Input costs are only one front where U.S. catfish producers are under pressure. Despite continuing issues with inspections of imported seafood, some lawmakers have rigidly argued against moving inspections from the FDA to the USDA as called for in the 2008 farm bill.
In fact, the farm bill passed by the Senate earlier this summer did away with the switch. Shortly thereafter, the House Agriculture Committee narrowly defeated a similar proposal, 25-20.
Prior to the vote, Minnesota Rep. Collin Peterson, ranking member, rued the fact that the FDA has responsibility for inspecting any food. “Frankly, in my opinion, FDA should have never been given authority over food safety. We should have kept that with the USDA in the first place and we’d have had a lot better situation in this country. If I had my way we’d take all the (food) inspection away from FDA and put it with USDA.”
Reasoning for the USDA seafood inspections often includes the long-standing complaint about the miniscule percentage of imports actually checked by the FDA. A mid-October analysis by The Catfish Institute found that between January and September of this year “citing the presence of illegal and potentially dangerous drugs and/or salmonella, the FDA refused 54 shipments of imported tilapia. … The countries of origin of rejected fish were China (29 refusals), Taiwan (24 refusals) and Malaysia (1 refusal).
“This nine month 2012 data compares with 61 refusals of tilapia shipments during the same period last year. After growing rapidly in recent years, imports of frozen tilapia fillets declined to 292 million pounds in 2011, down from 333 pounds in 2010. U.S. farm-raised catfish is a safe and delicious substitute for imported tilapia.
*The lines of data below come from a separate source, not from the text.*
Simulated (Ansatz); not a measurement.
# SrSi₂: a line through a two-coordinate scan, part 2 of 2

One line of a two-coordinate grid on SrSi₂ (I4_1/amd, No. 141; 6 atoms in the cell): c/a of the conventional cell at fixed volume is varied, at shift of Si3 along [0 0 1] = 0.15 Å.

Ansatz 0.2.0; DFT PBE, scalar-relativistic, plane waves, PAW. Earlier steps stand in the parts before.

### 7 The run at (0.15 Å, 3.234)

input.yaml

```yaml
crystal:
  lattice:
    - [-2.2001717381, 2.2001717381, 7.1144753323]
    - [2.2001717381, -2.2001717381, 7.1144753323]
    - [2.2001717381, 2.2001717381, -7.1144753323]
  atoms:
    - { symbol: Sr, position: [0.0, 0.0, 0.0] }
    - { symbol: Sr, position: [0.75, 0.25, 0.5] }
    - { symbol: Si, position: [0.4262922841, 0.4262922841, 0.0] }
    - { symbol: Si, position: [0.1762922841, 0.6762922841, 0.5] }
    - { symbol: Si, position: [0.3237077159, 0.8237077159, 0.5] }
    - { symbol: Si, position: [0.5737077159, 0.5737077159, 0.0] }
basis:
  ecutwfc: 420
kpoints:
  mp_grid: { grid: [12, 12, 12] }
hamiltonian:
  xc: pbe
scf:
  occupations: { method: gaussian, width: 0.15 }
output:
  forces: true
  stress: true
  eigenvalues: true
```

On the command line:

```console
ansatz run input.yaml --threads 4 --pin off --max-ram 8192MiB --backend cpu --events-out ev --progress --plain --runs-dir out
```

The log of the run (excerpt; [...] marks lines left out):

“Despite poor water quality and lax health and safety regulations, China is the world's largest producer and exporter of farmed fish. More than 80 percent of the seafood Americans eat is imported. Many consumers and experts are concerned because the FDA visually inspects only about two percent of these imports. Moreover, the FDA tests a mere two-tenths of one percent of imported seafood for banned drugs and illegal additives.”
An Oct. 22 report by NASS found that imports of catfish for August 2012 “totaled 23.7 million pounds, up 29 percent from the amount imported in August 2011. Imports were from Brazil, Canada, China, French Polynesia, Iceland, New Zealand, the Philippines, Thailand, and Vietnam. The (catfish) imports totaled 84.0 thousand pounds, which were from China.”
The NASS report, says Lowery, shows that “anytime you have something in the marketplace that’s a lot cheaper and, many time labeling isn’t enforced, it will have a big impact.
“A lot of companies here that are involved with seafood imports are about to come under a zero tariff. That’s because U.S. commerce officials won’t use a surrogate country that better reflects the market. They’re basing pricing and costs on Bangladesh and that skews the numbers. But they keep doing it and, as a result, it’s making it easier and easier for the importers.”